A Cup of Coffee Means a Lot

This morning I was sitting in the back yard with a cup of coffee. All of sudden a surge of memories from a particular experience from my past arose. These memories filtered into my mind through the cup of coffee in my hand and the temperature of the air. I was catapulted back to a time when I went to Los Angeles in search of my dream. The things that happened there were sad and unfulfilling. I ended up going back home with out the dream and not knowing why I had even experienced the whole thing in the first place. It was a very confusing time in my life that didn’t get resolved until now. At first, I began to feel the same emotions.

However, this moment, this morning, was pivotal because I had a live example of how our emotions are lodged in our bodies and continue to play themselves out as our life, because we are addicted to the emotion. We will go to any extreme to experience the emotion. Thus, we seek repeated relationships and experiences that bring up the same emotion until we begin to be conscious.

My emotions that came up this morning were based in the unworthiness I felt at that time in Los Angeles. I could see how that emotion had played itself out again and again in my various experiences since then. Now I have a bird’s-eye view of the emotion and even though it is still there, I no longer allow it to play into the experiences of my life. Now, I get to replant a new idea, a new thought, a new belief of worthiness and the willingness to let go and expand.
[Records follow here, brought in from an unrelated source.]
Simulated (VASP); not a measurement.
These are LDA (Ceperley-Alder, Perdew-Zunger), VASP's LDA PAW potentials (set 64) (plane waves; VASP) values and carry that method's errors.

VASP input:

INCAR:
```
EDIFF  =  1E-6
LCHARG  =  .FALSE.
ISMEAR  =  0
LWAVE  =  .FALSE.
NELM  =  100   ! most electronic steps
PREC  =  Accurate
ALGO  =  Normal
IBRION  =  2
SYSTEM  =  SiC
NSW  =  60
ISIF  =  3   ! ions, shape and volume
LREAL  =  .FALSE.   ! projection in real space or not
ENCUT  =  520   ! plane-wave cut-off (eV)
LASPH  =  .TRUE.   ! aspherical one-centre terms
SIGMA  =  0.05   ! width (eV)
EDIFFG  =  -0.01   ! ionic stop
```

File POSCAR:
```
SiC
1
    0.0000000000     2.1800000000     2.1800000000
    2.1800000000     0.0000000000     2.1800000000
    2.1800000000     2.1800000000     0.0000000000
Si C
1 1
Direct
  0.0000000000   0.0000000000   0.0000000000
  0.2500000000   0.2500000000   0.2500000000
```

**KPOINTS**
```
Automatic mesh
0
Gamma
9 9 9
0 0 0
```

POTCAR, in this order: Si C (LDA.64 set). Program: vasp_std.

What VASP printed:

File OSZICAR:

Our emotions can either run our life or empower our lives. They are signals of what is still within us that might need to either be embraced or released. Did you ever wonder why tasting a certain food might suddenly bring up what seemed like an insignificant, but emotionally powerful memory of your childhood? During my time in training as a actress, we used to do something called emotional recall and sense memory. When we wanted to bring up an emotion up for the stage, we practiced by using objects that might bring up emotional memories for us. We could then call these up consciously when we needed them because we had processed them.

We can do this for ourselves anytime consciously or unconsciously. As for example, this morning, if I had not been conscious of what was occurring, I might have robotically felt those emotions and then brought them into my day and into all my interactions with others, not even knowing that I was doing it.

Being conscious of ourselves and examining our minds and finally practicing the science of letting go and replacing those beliefs behind the emotions is like peeling back an onion. Until we realize that there is a Power so much greater than all that we hold onto so dearly that is here within us, waiting our recognition, we will continue to spin in past emotions and memories and let them control our present lives. It takes practice.

We have everything within us to take us through any experience of our past and release it. We might have a history, but we do not have to continue to live it. Now is what matters. What are we going to do now? How are we going to live now in the precious present moment? Can we forgive everything. Can we begin to create a new future?

For myself, when I look back at that particular time, I can see that I was searching for my good. I might have gone about it in a confused way, but I was confused at the time. There is nothing wrong with that. It’s where I was at the time, and it doesn’t have to affect my now.

I can see now that it was my intense love for life that carried me through that experience and has never left me.  That Love is the Power of Spirit in and through us. When that same Love is directed consciously, we are able to move forward into a more expanded life.

I love a cup of coffee in the morning. Now, it means all the more to me. I bless it.